Axis Bank
An employee speaks on his mobile phone as he walks inside Axis Bank's corporate headquarters in Mumbai July 17, 2012.Reuters

Prime Minister Narendra Modi headed cabinet committee on economic affairs (CCEA) granted permission to Axis Bank to raise its foreign shareholding limit to 74 percent from the existing 62 percent.

A move, reported Press Trust of India, had the potential to bring in foreign inflows of about Rs. 12,973 crore.

As the capital inflow of Axis Bank was more than Rs. 5,000 crore, India's government monitored approval body Foreign Investment Promotion Board (FIPB) had reserved its decision on allowing such huge investments. The inter-ministerial board headed by economic affairs secretary Shaktikanta Das had recommended the proposal to CCEA.

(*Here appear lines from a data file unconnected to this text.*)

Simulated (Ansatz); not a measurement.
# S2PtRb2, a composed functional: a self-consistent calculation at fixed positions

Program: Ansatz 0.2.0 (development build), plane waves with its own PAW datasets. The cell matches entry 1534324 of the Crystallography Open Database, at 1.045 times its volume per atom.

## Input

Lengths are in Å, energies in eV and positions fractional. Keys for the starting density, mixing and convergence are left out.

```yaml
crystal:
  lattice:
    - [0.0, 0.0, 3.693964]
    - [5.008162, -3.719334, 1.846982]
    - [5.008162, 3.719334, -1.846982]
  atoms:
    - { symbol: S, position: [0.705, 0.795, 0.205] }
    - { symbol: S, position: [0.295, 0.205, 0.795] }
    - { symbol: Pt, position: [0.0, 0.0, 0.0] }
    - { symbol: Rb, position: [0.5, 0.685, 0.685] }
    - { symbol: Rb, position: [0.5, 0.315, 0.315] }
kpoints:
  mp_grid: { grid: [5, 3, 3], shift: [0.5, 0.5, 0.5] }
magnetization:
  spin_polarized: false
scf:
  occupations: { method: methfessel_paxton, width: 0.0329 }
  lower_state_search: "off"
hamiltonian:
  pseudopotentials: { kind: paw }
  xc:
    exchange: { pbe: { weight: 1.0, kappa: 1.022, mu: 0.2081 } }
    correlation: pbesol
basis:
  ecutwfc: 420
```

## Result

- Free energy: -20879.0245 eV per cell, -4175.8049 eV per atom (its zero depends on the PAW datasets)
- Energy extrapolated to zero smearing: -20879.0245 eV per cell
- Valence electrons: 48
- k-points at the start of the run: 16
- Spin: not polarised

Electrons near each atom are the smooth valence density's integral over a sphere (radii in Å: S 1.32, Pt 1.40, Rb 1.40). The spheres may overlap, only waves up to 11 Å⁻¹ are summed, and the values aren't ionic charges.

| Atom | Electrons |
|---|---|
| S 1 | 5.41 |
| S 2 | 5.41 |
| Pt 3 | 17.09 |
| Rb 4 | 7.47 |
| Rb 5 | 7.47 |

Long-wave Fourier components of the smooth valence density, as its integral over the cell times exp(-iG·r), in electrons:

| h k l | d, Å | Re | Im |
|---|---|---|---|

Currently, India's private banks are allowed to raise foreign capital up to a limit of 74 percent. However, Foreign institutional investors (FIIs) cannot hold more than 49 percent of such investments.

Last week the country's third largest private sector bank, Axis, said it would raise Rs. 3,372 crore via green bonds (debt instrument used to raise funds for environmentally benefitting projects) on the U.S. bourses.

Promoted by financial institutions such as UTI, LIC, GIC and its subsidiaries, Axis began its operation in 1994. For the financial year ended March 31, 2016, the bank's net profit increased to Rs. 8,223.66 crore from Rs. 7,357.82 crore in the previous financial year.